Blog Post 3- Visual and Text Documents :)


When it comes to the subject of slavery, I have always liked to learn about slaves interacted beyond working. For instance, learning about how slaves created songs and dances has always interested me because they still managed to retain some amount of hope and happiness during immense torture and mistreatment. Instead of giving up, most slaves ended their days by meeting with other slaves and dancing and singing together regardless of language barriers and different cultures.

In the first source which was created by J.P Temple, it is clear that slaves were forced to learn English and abandon their African culture because the title of the song is “Come and Dance To Night”. Instead of tonight, the title includes “to night” which shows that even though slaves could not speak their language or spread their culture, they were still not allowed to be taught English. Instead, slaves had to pick up on what they heard and often poorly articulated English or spelled words incorrectly because of the belief that slaves should not be taught English. This source also emphasizes the tradition which I described earlier where slaves spent their nights gathering together to sing and dance. “Come Dance To Night” invites slaves to stop their work at the tobacco fields and cotton plantations for the day and to dance,”From the cotton plants your hoeing, from the fields where baco’s growing . Come and dance tonight,”. This source directly tells us how slaves bonded together during slavery and embraced each other regardless of their individual cultures, something that Americans should have learned from.  This idea is also followed with the second source, a song by Dave Braham and Ed Harrigan.

In the second source, we see the cover of a song created in 1877. In this image, we see two Africans together who appear to be washing some sort of equipment. Additionally, it seems like one of the workers is washing while the other is writing down something which could be the lyrics to the song. Through this image, we see that Africans continued to incorporate songs into their daily lives even after slavery was “abolished” in 1865. The songs that slaves created during their times of hardship inspired thousands of others to do the same and to continue to create songs and sing together during the worst of times.

Through these sources, many research questions that pertain to the culture of slavery could be asked. For instance: “when and why did slaves begin to create songs during slavery?” or “how did the first few groups decide to meet and spread their cultures through song and dance?”.

One thought on “Blog Post 3- Visual and Text Documents :)

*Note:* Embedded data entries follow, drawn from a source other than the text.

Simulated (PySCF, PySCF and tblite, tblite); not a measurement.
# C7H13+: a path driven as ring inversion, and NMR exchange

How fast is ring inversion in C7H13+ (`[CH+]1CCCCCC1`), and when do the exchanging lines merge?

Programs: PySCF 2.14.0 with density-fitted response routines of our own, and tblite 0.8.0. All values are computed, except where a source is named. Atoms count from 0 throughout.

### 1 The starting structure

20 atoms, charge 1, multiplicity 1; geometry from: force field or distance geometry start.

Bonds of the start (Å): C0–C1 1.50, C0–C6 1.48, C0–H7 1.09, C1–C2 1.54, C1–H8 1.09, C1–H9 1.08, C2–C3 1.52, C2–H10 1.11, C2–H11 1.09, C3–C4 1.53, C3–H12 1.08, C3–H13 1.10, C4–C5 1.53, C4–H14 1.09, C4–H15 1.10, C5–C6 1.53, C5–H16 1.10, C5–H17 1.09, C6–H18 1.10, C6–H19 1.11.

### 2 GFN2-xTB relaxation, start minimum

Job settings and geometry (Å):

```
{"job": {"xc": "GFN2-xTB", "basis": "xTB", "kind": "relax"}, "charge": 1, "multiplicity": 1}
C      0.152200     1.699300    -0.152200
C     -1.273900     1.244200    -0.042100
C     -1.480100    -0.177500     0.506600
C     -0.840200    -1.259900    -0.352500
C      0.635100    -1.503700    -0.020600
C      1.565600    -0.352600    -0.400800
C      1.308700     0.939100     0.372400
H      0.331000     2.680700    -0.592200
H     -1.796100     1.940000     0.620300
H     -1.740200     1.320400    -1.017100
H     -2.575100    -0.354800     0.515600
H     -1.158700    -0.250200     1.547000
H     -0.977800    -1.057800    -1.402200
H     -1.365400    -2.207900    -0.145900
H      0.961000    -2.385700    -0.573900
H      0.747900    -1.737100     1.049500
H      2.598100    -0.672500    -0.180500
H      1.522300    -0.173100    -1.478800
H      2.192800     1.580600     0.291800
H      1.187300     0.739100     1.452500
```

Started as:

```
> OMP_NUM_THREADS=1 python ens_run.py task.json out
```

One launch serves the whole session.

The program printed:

  1. These are excellent historical sources that characterize your theme well! This is a topic that has always interested me, and we need so much more work on this particular area of study. Of the entire enslaved population in the Americas, people came from different communities with distinctive cultures, customs, and languages. From the perspective of enslavers who bought newly arrived enslaved people, this was advantageous because it might prevent communication between slaves and prevent acts of resistance. Of course, we know that this is not true because even though enslaved people came from different communities, they shared a similar experience that brought them together in other ways and still shaped kin-like networks and a sense of community. There was also an amalgamation of different cultural practices that also brought people together.

    I think your choice of studying this theme through a lens of music and song opens new perspectives that would significantly contribute to the history of slavery. There is power, emotion, and bonding that happens in music. Your research questions strongly reflects this potential!